When a thirtysomething drifter, sporting the beard of the fitfully employed, shows up at an old friend’s doorstep at 2 a.m., looking for a place to crash, the dynamic between them is easy to read. The friend is happily married to a smart, utterly agreeable woman, and he has a stable job and a quaint home where talks about children have reached an advanced stage. In other words, he’s grown past the time in his life when allowing his patchouli-stinking chum to enjoy semi-permanent residence on his couch is the thing to do. The awkwardness of their reunion lingers throughout Lynn Shelton’s Humpday, as it would among friends who have so obviously grown apart. But first impressions don’t begin to tell the tale in this honest, audacious high-wire comedy. Items shift considerably during flight.
The ideal way to experience Humpday is with little to no knowledge about where it’s heading—and if you have that kind of faith, please go now—because it sounds so outrageous on its face. Mark Duplass and Joshua Leonard, both extremely skilled in semi-improvisational indie fare (Duplass co-wrote, co-directed, and starred in The Puffy Chair and Baghead; Leonard appeared in The Blair Witch Project), fall into an easy chemistry as friends who look at each other’s life with a sliver of envy. After hooking up with a polyamorous woman, Leonard beckons Duplass to come over to her bohemian pad for drinks and more; before long, Duplass loosens up and parties as if he were in college again. When the topic turns to an amateur “arty” porn festival called Humpfest, Duplass makes the shocking proposal that they could really push the envelope by shooting two straight guys fucking—namely, him and Leonard.

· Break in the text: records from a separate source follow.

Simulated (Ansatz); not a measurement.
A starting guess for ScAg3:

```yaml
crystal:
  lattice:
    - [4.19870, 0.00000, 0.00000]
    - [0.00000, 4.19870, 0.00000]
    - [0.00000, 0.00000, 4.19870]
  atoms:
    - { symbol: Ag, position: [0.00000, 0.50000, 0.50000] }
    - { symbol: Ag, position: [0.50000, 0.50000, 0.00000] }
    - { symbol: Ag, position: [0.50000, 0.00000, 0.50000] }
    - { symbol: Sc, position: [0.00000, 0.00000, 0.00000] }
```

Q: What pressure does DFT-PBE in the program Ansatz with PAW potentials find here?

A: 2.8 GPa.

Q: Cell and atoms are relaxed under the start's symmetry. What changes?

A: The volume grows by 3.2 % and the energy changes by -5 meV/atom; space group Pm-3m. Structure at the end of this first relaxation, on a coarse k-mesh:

What follows is a hilarious game of chicken: Neither man wants to think of himself as close-minded and prudish, and in a way, they both want to force together a friendship that’s drifting irrevocably apart. They’re also at a crossroads in their lives where they need to commit to something—Duplass to fatherhood and the professional class, Leonard to his Kerouac waywardness—but they’re deeply uncertain about it. Shelton and her cast have an awfully steep challenge in making the “straight porn” idea plausible, but in scene after scene, Humpday carefully raises the stakes until it hits a finale loaded with humor, tenderness, and delicious ambiguity. It’s like Old Joy by way of Judd Apatow.